(A more appropriate but even-less-catchy title might have been ‘accelerating runs from the debugger‘. As elaborated below, these two are not strictly equal).
A common notion is that debug builds can and should carry as much debugging overhead as one can possibly scram in – after all, the point in debug builds is exactly this, debug, and you should never care about their performance. After too many cases of slow-to-the-extent-of-utterly-unworkable builds, I respectfully disagree. In this and the next post, a few techniques to make debug builds run faster are laid out.
Introducing the Windows Debug Heap
As many, many, have already discovered – the WDH is a big deal as far as performance goes, and yet MSDN is unusually terse about it. The HeapSetInformation page says:
When a process is run under any debugger, certain heap debug options are automatically enabled for all heaps in the process. These heap debug options prevent the use of the LFH. To enable the low-fragmentation heap when running under a debugger, set the _NO_DEBUG_HEAP environment variable to 1.
And in some arcane corner of the WinDBG documentation:
Processes that the debugger creates (also known as spawned processes) behave slightly differently than processes that the debugger does not create.
Instead of using the standard heap API, processes that the debugger creates use a special debug heap. You can force a spawned process to use the standard heap instead of the debug heap by using the _NO_DEBUG_HEAP environment variable or the -hd command-line option.
(While the latter was written for windbg, everything except the –hd switch holds equally for VS).
What are these ‘certain heap debug options’? What is the price in performance? Can the WDH be avoided altogether? Stay tuned.
Creating and Avoiding the WDH
The debugger itself calls IDebugClient5::CreateProcess2 which creates a debuggee process with WDH by default. The WDH creation can be bypassed by specifying DEBUG_CREATE_PROCESS_NO_DEBUG_HEAP in the options argument, and the MS debuggers do exactly that when the aforementioned environment variable _NO_DEBUG_HEAP exists and is set to 1.
( I suspect the underlying appartus is that CreateProcess with the DEBUG_PROCESS flag causes windows to check the environment variable _NO_DEBUG_HEAP and decide which process heaps to create, but I didn’t verify).
You can set this environment variable either globally for the machine (as I do) or in a specific debug session via the project properties:
What the WDH Does
- The only documented effect is disabling the LFH – which makes sense, as these are mutually exclusive heap layouts. You do lose some speedups by dropping the LFH but by and large this is a negligible factor compared to the others.

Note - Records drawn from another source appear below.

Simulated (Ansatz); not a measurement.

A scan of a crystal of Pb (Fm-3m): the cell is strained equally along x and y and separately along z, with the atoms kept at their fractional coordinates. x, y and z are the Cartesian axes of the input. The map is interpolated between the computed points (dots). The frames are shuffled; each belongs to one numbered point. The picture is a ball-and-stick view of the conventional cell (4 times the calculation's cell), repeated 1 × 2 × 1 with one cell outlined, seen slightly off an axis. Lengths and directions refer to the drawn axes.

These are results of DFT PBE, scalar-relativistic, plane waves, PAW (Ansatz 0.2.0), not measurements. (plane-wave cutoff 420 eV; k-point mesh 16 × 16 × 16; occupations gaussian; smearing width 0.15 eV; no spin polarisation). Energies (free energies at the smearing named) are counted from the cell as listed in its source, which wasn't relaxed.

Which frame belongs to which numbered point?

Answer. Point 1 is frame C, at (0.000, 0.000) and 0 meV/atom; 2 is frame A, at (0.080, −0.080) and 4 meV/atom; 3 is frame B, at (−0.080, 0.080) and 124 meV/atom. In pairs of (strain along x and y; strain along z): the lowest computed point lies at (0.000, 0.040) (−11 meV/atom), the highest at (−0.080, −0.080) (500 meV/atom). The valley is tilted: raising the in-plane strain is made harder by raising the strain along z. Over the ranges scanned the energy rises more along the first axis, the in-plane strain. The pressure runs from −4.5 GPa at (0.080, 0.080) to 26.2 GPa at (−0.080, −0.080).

2. On every allocation the memory manager initializes every allocated DWORD to 0xbaadfood, and on every deallocation sets the memory to 0xfeeefeee – in addition to some bookkeeping just after the allocated chunk. Here’s the normal view:
And here’s the view with _NO_DEBUG_HEAP=1:
These magic numbers can help in some debugging scenarios – use of uninitialized heap memory, and usage after free – but truth be told, they rarely do. Here are some more details. Most of the extra time, however, is not spent there.
3. On every memory operation, the WDH walks the heap and checks for integrity! To observe, add some corruption:
Now run again with _NO_DEBUG_HEAP set to 1 – and watch the assertion vanish.
Err, this stuff actually sounds useful. Sure I should I disable it?
For regular C++ applications – beyond a doubt, yes.
the CRT delivers identical functionality, on top of the windows debug heap, with different magic numbers: 0xcdcdcdcd for fresh allocations and 0xdddddddd for freed memory. If you leave the WDH on you’re initializing memory chunks twice – and worse, checking heap integrity – for each allocation. In regular development scenarios WDH is just empty, very expensive overhead.
By ‘regular’ C++ programs I mean those that don’t do anything fancy with the heap and just stick to the built in CRT heap. You can overload new/delete, as long as your overloads eventually call the shipped new/debug/malloc/free, or some dbg/aligned siblings.
One potential argument in favour of leaving the WDH on is that unlike the CRT debug heap the WDH is operational in release builds also, but (1) it is disabled for any launch outside a debugger anyway, (2) in the extremely unlikely case that you’d require memory integrity checks but don’t want to run a debug build, I would suggest just editing your debug configurations to include optimizations. (add /O2).
Oh, and in our applications setting _NO_DEBUG_HEAP=1 accelerated some runs by a factor of 10. Nough said.
Edit (Oct 6 2014):
Remarkably, 3 weeks after initially publishing this post it seems the VC team themselves agree. Beginning with VS “14”, the WDH will be opt-in, not opt-out – as it ought to be.